See What Developed – Elsa Dorfman’s Photography

We love Errol Morris and Polaroids. Just had to have Michael Masterson review this super new doc. Treat yourself!

By Michael Masterson

The B-Side: Elsa Dorfman’s Portrait Photography

When I was a teenager I wanted a Polaroid SX-70 camera so badly I could taste it. When my parents finally caved in and gave me one for Christmas, I was entranced with the magic of instant photography. However my artistic ambitions were immediately limited because the film and flash bars were so expensive for a kid. Each print was precious.

In Errol Morris’s “The B-Side: Elsa Dorfman’s Portrait Photography” we find out that this renowned Polaroid portraitist always had to pay for her own film too. One can imagine how costly 20 x 24” Polaroid film is and it explains the title. She usually only took two photos using the large format camera, letting the client choose one and keeping the other for herself like the B-side of a 45-rpm record. The film walks us through Dorfman’s life as Morris chats with her and she pulls photo after photo from stacks of flat files including many photos she hasn’t seen herself for decades.

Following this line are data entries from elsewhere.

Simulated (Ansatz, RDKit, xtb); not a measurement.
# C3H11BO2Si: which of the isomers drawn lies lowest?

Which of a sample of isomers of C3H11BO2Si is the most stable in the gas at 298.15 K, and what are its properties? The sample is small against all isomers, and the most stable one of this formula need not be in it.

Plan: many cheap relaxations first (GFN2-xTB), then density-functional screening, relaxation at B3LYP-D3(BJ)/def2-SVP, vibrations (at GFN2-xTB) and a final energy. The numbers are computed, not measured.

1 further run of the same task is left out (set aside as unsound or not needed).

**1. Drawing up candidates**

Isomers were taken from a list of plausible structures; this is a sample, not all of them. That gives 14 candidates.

From the moment you first see Dorfman onscreen you love her warmth and authenticity. It’s like watching an old friend reminisce. A series of random encounters and events shaped her and a career that would have been unlikely for a “nice Jewish girl from Boston” in the 50s. Dorfman’s life is as much as a woman’s story as an artist’s journey. From an era when women were expected to marry and stay home with their family, she bucks the system repeatedly discarding the expectations of her parents and society.

After college she got a job at the Grove Press in New York mostly making copies laboriously in the pre-Xerox era for authors who came in needing manuscripts duplicated. Among them was Alan Ginsberg who became a lifelong friend and frequent portrait subject. After tiring of New York, she moved back home and took a teaching job. It was not a good fit. A parent even tells her she doesn’t really belong there.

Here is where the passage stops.